Guided by pure greed, the talented writer Merle Miller in the 1960s thrust himself into the network television meat grinder with gay abandon. That train wreck is chronicled in his 1964 book “Only You Dick Daring” which I read in 1965 on the recommendation of Jim McLaughlin when we both were working the copy desk at the Idaho Evening Statesman. Thank you Jim..
The show that Miller researched and marketed to devious United Artist and CBS executives was called “Calhoun” -- an hour-long drama featuring former child star Jackie Cooper as a county extension agent. A pilot may have been filmed but the show was DOA.
The cast of evil characters in the drama about the drama is difficult to keep straight but Skippy Jim James Aubrey, CBS president at the time, was the chief gate keeper of American television cultural enhancement. The premise that CBS would launch a show dealing with social justice and other challenging issues in the age of the Beverly Hillbillies is side splitting funny.
Having worked eight years in the Agricultural Extension Service, I can testify that it’s all about brucellosis, creep feeding pigs and bloated cows for the agricultural agent. As for the home economist, it’s how to avoid botulism while canning beans. Unless the town gets wiped out by poisonous beans every week, I don’t see how you can sustain a series about an extension agent. But Miller persevered in the face of insurmountable odds.

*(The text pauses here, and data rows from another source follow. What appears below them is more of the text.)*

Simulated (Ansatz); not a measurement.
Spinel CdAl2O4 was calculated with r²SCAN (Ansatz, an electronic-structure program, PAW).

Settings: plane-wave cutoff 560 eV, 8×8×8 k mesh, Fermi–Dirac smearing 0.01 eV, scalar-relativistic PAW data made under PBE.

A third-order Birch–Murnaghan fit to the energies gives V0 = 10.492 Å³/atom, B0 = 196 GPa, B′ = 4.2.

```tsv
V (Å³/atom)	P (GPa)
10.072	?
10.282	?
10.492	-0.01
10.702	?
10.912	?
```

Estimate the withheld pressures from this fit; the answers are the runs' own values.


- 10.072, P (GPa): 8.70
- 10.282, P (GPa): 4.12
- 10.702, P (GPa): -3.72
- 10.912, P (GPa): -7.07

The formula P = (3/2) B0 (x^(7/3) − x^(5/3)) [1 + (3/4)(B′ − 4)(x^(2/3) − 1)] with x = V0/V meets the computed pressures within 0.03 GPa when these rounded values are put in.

The jargonized dialogue of the TV executives as reported by Miller is hilarious and sounds like the script of the adults in “The Graduate.” At one meeting, a United Artist executive observes: “We’ve got to tell the audience where the bathroom is.” Behind his back, the executives observed that Miller was having a nervous breakdown and Cooper may have been hiring other writers for the ill-fated show while professing his love of Miller’s script with several “God bless yous.”
Miller got precious little money for his efforts except his well kept diary allowed him to write a hilarious book that no doubt was a best seller. Unrelated in this volume are chapters on Miller returning to Iowa for his high school reunion and his writing a script for the TV movie “The American” about Ira Hayes, the Marine who may or may not have raised the flag at Iwo Jima in World War II.